Last week, I wrote about becoming the referee in our own lives.
The writing had more of a prophetic voice than the pastoral voice that comes naturally to me. Usually I lean toward reflective, careful, warm, pensive ways of sharing and being with people. Pastoral care (spiritual care) is at the center of ministry for me.
But in that post, like ancient Israel’s prophets or John the Baptist, my tone was far more clear, direct, and definitive. Declarative. “No one gets to tell you, ‘no harm, no foul.’ You are the ref in your own life. You are the steward of your experience. No one else.”
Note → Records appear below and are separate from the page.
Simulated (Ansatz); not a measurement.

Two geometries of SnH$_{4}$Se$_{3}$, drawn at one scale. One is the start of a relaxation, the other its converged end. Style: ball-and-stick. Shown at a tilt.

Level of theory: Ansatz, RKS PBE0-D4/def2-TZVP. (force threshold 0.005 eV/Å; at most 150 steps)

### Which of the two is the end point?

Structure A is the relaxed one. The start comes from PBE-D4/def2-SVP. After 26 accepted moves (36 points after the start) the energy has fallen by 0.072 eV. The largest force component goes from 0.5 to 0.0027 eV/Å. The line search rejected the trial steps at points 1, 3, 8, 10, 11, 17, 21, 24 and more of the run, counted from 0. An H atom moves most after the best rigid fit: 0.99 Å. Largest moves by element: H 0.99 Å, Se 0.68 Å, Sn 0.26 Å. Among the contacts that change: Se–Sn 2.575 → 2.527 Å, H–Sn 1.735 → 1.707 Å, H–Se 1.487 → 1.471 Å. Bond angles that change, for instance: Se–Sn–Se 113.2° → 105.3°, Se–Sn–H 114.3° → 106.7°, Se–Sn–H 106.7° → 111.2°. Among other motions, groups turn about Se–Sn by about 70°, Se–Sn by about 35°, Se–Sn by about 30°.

I squirmed a bit as I prepared to publish. I heard that clarity and sharpness—not sharp like a knife, but sharp like focusing a picture. The opposite of blurry. But, ummmm, different.
Is it OK that this sounds different? What if people are confused or put off by the shift in tone? Should I go back and soften it?
After some pondering, praying, and processing, I sensed a settledness about publishing it with the original sharp focus. Here’s why: “Pent-up truth-telling tends to come out with some velocity on it.”[1]
Here’s my why:
I’ve worked so hard for so long to even get to a point where I had words about becoming the ref in my own life. So many things about me, from being a white woman raised in suburban Atlanta in the 70’s and 80’s to my particular family story to my birth order to my interior hardwiring to living as an Enneagram 2 to being taught that Jesus only wanted me for a sunbeam (a lesser sunbeam, of course, because girl) for so, so long, plus a dozen other realities, shaped me to be someone who had to work for years to tell the truth about what I experienced, what I felt, what I saw, what I knew to be real in my own personal journal.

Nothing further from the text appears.